Increased I/O Wait and CPU Load after Upgrading MySQL from 5.7 to 8.0

Hello,

I’m dealing with an issue where immediately after upgrading MySQL from version 5.7 to 8.0, there’s been a significant increase in I/O wait and CPU load. Please refer to the attached PPM graph. I have a cluster consisting of 3 nodes, with 2 nodes designated for read-only and one node for read-write operations. The CPU load on the read-write node is exceeding the threshold value. Is there any configuration adjustment, different from version 5.7, that can alleviate the load on these nodes?

Thank you for any advice.

These nodes are running as VPS on Proxmox virtualization with configuration:
4x core (Intel(R) Xeon(R) Gold 6138 CPU) , 24GB RAM , SSD Samsung SSD 870 EVO

Below is the my.cnf configuration:

[mysqld]
user = mysql
pid-file = /var/run/mysqld/mysqld.pid
socket = /var/run/mysqld/mysqld.sock
port = 3306
basedir = /usr
datadir = /var/lib/mysql
tmpdir = /tmp
lc-messages-dir = /usr/share/mysql
skip-external-locking
skip-name-resolve
bind-address = 0.0.0.0

#key_buffer = 16M
max_allowed_packet = 32M
thread_stack = 2048K
thread_cache_size = 8

log_error = /var/log/mysql/error.log

percona SETTINGS
server-id=1

innodb_file_per_table=1
innodb_redo_log_capacity=640M
innodb_buffer_pool_size=16G
innodb_buffer_pool_instances=16
innodb_buffer_pool_chunk_size=128M
innodb_flush_method=O_DIRECT
innodb_thread_concurrency=15
innodb_flush_log_at_trx_commit=0

wsrep_sst_method=xtrabackup-v2
wsrep_provider=/usr/lib/libgalera_smm.so
wsrep_provider_options=“gcache.size = 5G;cert.log_conflicts=YES;gmcast.peer_timeout=PT10S”
pxc-encrypt-cluster-traffic=OFF
wsrep_log_conflicts=ON
wsrep_cluster_name=xxx
wsrep_cluster_address=gcomm://x.x.x.x.x.x.x.x.x.x.x.x.x.x…x
wsrep_slave_threads=8
wsrep_node_name=x.x.x.x
wsrep_node_address=x.x.x.x
wsrep_sst_donor=x.x.x.x
wsrep_retry_autocommit=5

pxc_strict_mode=ENFORCING

sql_mode=“NO_ZERO_IN_DATE,NO_ZERO_DATE,ERROR_FOR_DIVISION_BY_ZERO,NO_ENGINE_SUBSTITUTION”
log_timestamps=SYSTEM
group_concat_max_len = 64M

tmp_table_size = 128M
sort_buffer_size = 2M
join_buffer_size = 2M
table_open_cache=2048
max_connections=500
max_heap_table_size = 512M
innodb_lru_scan_depth = 256

binlog_format=ROW
default_storage_engine=InnoDB
innodb_autoinc_lock_mode=2

[mysqldump]
quick
quote-names
max_allowed_packet = 64M

[client]
port = 3306
socket = /var/run/mysqld/mysqld.sock

[mysqld_safe]
socket = /var/run/mysqld/mysqld.sock
nice = 0
service_startup_timeout = 2880

PPM

userstat=ON

Screenshot of increse load and i/o wait from PPM

The upgrade took place on 03/25, coinciding with a noticeable increase

Hello @cesanek,
It’s PMM, not PPM. :slight_smile: Anyways, is there anything notable in MySQL’s error log? Have you looked at the performance schema waits tables in PMM to see what the IO is waiting on?

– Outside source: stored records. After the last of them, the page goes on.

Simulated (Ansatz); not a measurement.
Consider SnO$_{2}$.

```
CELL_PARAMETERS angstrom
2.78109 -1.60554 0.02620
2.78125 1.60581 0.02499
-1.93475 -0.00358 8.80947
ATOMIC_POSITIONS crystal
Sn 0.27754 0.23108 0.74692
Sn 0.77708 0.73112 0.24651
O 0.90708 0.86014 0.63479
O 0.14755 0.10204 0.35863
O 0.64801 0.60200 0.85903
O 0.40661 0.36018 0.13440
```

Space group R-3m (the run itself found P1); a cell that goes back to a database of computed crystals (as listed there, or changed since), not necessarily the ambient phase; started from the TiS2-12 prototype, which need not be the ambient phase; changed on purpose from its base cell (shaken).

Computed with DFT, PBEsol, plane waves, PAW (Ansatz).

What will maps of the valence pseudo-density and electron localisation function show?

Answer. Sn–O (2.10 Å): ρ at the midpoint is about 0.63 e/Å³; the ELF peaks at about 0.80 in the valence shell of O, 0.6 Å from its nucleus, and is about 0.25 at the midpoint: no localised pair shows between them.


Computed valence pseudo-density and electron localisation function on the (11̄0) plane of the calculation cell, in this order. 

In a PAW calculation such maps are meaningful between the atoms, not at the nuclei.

innodb_lru_scan_depth I would revert this back to the default, and instead opt to set innodb_flush_neighbors=0 instead.

Thanks for your reply! I haven’t found anything relevant in the MySQL’s error log. I adjusted innodb_lru_scan_depth and innodb_flush_neighbors as you suggested, but unfortunately, these changes haven’t had a significant impact on CPU load or I/O waits. There was a change in these parameters around 14:45 according to the graph.

Can you please show that Perf Schema waits graph using the same time range as your CPU graph above?

Sure!

On the Waits(Load), yea, there’s an overall increase in everything, and your iowait increases as well. Maybe try sync_binlog=1000, or innodb_thread_concurrency=0 Side note, tmp_table_size and max_heap_table_size should be the same, as the lower of the two is the actually used value. The nice=0 i’ve never seen before; I would remove that.

My bad, binary logs are enabled by default since MySQL version 8.X. However, we don’t need them because we don’t use master-slave replication, so I disabled binary logs completely. This, however, did not reduce the high CPU load. So, following your recommendation, I tried to set the parameter ‘innodb_thread_concurrency=0’, but this also had no noticeable effect on CPU load. Do you think there are any other options?

And thank you for mentioning other additional incorrect settings.

BTW:
I will add that the problem only occurs on the node that is designated as the write node using a proxy. The cluster is configured with 2 nodes for reading and 1 node for writing only.